Zedekiah’s Cave / Solomon’s Quarries (Jerusalem, Israel)

Zedekiah’s Cave/Solomon’s Quarries (Jerusalem, Israel)

Beneath the Muslim Quarter in Jerusalem’s Old City is an underground quarry that goes by two names: Zedekiah’s Cave and Solomon’s Quarries. The names reflect the two main legends that surround this 750-foot-long (228.6 m) collection of caverns.

The first story is that King Zedekiah fled through the cave to escape from attacking Babylonians around 587 BCE. At the time, the legend goes, the cave extended all the way to Jericho—a distance of about 13 miles (21 km). The Babylonians chased Zedekiah to Jericho, capturing and blinding him. The dripping water in the cave is thus known as Zedekiah’s Tears. The second story involves King Solomon, who is fabled to have used stones from the cave to build the First Temple in the 10th century BCE.
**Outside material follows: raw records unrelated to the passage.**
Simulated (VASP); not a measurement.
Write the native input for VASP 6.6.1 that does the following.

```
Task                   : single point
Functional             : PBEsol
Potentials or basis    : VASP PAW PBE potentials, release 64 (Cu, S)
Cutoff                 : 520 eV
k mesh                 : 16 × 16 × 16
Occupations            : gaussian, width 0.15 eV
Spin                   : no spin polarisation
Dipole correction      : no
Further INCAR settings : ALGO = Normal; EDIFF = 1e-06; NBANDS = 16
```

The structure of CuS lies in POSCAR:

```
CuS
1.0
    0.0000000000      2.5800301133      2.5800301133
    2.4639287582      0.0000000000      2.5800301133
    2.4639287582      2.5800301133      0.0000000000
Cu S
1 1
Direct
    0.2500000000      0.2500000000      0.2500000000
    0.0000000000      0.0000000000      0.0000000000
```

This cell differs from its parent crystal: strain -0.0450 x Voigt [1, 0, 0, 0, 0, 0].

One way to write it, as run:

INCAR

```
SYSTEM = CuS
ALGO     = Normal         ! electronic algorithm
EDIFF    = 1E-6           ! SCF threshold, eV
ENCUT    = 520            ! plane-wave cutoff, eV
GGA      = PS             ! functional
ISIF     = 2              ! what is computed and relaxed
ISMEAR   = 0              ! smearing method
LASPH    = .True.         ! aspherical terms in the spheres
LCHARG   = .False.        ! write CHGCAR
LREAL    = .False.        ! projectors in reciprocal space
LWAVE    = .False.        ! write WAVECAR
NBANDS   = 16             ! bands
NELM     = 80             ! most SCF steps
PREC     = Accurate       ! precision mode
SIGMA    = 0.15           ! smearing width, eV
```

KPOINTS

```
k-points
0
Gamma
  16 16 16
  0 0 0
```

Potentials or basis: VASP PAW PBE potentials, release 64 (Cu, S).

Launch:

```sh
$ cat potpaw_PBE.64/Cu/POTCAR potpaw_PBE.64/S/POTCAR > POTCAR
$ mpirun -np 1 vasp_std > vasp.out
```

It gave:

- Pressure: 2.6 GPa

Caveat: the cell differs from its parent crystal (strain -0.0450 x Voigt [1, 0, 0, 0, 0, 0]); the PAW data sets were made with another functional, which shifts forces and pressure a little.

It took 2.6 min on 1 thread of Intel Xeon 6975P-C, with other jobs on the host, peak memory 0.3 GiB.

There is no archaeological evidence to support either premise. However, chisel markings on the walls suggest Zedekiah’s Cave was one of the quarries that supplied limestone for King Herod’s Second Temple and Temple Mount expansion. The stones of the Western Wall (also called the Wailing Wall)—Judaism’s most sacred prayer site—may indeed have come from this cave.